Dr Kei Miller is a Jamaican poet, novelist, essayist and editor based at the University of Glasgow, who works in a range of different media to promote international awareness of Caribbean culture and literature. He has championed the Caribbean voice as judge of the Commonwealth Book Prize, as editor of the Heinemann Caribbean Writers series, and in his own creative output of three books of poetry, two novels, one collection of short stories and a forthcoming book of essays. He provides guidance and encouragement to emerging writers through festivals, workshops and residencies, is an established practitioner-tutor for the British Council, and has been recognised as an important cross-cultural voice in being selected for a leadership role with the International Writing Program at Iowa State University.

Underpinning research

The research of Kei Miller (Reader in English Literature, University of Glasgow, 2007-present) takes four main forms.

The first is poetry, as embodied in three published collections (2006; 2007; 2010) which explore Miller's personal responses to living in Jamaica, to emigration and exile, to travel, and to the linguistic, political, racial, intellectual and emotional conflicts he has encountered as a Jamaican at different stages of his personal and artistic development. The link between Miller's poetry and song, as indicated in the title of his latest collection A Light Song of Light, was recently highlighted by his commission to work on a libretto for a new work for voices and instruments to be performed at the Wigmore Hall.

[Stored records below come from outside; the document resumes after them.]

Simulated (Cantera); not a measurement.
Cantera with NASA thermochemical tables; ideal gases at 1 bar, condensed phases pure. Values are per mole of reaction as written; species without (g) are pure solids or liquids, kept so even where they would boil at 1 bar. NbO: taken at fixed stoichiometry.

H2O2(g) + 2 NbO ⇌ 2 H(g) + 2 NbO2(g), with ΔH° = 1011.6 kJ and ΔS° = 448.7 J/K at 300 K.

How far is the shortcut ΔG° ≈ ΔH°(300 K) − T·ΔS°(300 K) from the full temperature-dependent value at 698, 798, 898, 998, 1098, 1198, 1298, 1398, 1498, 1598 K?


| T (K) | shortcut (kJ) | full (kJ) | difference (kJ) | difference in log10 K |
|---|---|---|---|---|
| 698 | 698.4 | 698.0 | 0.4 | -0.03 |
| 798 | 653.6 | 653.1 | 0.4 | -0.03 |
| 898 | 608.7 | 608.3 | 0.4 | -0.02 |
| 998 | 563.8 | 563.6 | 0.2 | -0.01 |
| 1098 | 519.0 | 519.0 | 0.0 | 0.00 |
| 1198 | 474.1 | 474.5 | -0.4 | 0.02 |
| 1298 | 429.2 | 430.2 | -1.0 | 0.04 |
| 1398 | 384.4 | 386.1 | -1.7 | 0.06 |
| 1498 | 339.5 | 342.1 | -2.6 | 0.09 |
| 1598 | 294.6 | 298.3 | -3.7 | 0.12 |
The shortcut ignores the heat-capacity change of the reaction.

The second form is prose fiction, as represented by two novels and miscellaneous short fiction (2006; 2008; 2010). These address the problem of bringing home a sense of new possibilities, discovered abroad, without either losing awareness of one's own identity or becoming embroiled in old familiar restrictions; and questions of how to communicate the specifics of Caribbean culture to the world at large, in such a way as to enable listeners and readers to understand and pay attention.

The third form is that of the experimental essay. A collection is forthcoming in 2013 which expands on the topics explored in his verse and fiction as it describes Miller's movements across Caribbean, European, African and American horizons, using a variety of techniques that incorporate memoir, interview, prayer, invocation and prophecy. The essays were written for occasions that range through the spectrum from private and personal to public and formal. Their close alliance both to prose fiction and to poetry has been commented on in readers' reports.

The final form in which Miller has worked is that of the edition. In 2007 Miller put together the Carcanet New Caribbean Poetry: An Anthology, which showcases the writing of both newly established and emerging poets, making some of these internationally available for the first time. More recently (2011) he has been appointed series editor for the Heinemann Caribbean Writers Series, several titles of which are included on O and A level syllabuses in nine Caribbean countries.

References to the research

Poetry
Kingdom of Empty Bellies (Heaventree Press, 2006)

There is an Anger that Moves (Carcanet, 2007)

A Light Song of Light (Carcanet, 2010) [REF 2]

Prose Fiction
Fear of Stones and Other Stories (Macmillan Caribbean, 2006)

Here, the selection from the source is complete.